[Math] Marginal of Dirichlet distribution is Beta (integral)

calculusintegrationprobabilityprobability distributionsreal-analysis

Just for the sake of simplicity, take $K=3$ then a random vector $(X_1,X_2,X_3)$ has a Dirichlet distribution, i.e. $(X_1,X_2,X_3)\sim Dirichlet(\alpha_1,\alpha_2,\alpha_3)$ if the density takes the form:
$$p(x_1, x_2) \propto x_1^{\alpha_1-1} x_2^{\alpha_2-1} (1-x_1-x_2)^{\alpha_3-1}.$$
The support is the $2$-dimensional simplex: $0<x_1,x_2,x_3<1$, $x_1+x_2+x_3=1$.

The dependence is just on two variables because of the restriction $x_1+x_2+x_3=1$. So one can ask about the distribution of $X_1$ and $X_2$.

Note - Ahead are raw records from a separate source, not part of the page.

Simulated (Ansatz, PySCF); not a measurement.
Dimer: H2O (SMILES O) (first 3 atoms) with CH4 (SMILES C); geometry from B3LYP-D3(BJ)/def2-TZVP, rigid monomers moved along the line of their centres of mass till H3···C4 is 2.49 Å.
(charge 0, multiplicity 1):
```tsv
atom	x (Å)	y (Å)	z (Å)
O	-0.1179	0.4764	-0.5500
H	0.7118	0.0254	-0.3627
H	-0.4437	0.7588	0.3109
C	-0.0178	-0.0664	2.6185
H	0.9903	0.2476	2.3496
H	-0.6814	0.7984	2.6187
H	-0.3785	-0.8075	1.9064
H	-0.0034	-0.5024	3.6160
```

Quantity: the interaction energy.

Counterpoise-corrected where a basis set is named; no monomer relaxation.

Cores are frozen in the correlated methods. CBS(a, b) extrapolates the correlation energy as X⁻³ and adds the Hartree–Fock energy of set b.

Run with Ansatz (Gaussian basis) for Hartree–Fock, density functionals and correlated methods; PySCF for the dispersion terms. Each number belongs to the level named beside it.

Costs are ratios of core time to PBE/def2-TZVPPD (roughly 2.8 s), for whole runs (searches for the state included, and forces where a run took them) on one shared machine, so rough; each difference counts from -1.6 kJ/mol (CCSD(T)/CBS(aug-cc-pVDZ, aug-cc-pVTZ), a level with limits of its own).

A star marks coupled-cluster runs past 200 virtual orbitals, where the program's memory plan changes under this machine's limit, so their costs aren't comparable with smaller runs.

My question is: How to prove (easily) that the marginals are Beta distributed. For instance, $X_1\sim Beta ( \tilde{\alpha}_1, \tilde{\alpha}_2)$ and what are the parameters?

It should be:
$$p(x_1) = \int_0^1 p(x_1,x_2)dx_2 \propto x_1^{\alpha_1-1}\int_0^1 x_2^{\alpha_2-1} (1-x_1-x_2)^{\alpha_3-1} dx_2.$$

It is the latter integral I struggle with: I tried expanding the power using Newton's binomial but I get weird things. Does anyone see the mistake/way to proceed or have an easy proof? Thanks a lot!

Best Answer

Hint: Substitute $x_2=(1-x_1)u$ in the last integral.


You should obtain that $X_i \sim \operatorname{Beta}(α_i, \displaystyle\sum_{i\neq j=1}^{3}α_j)$.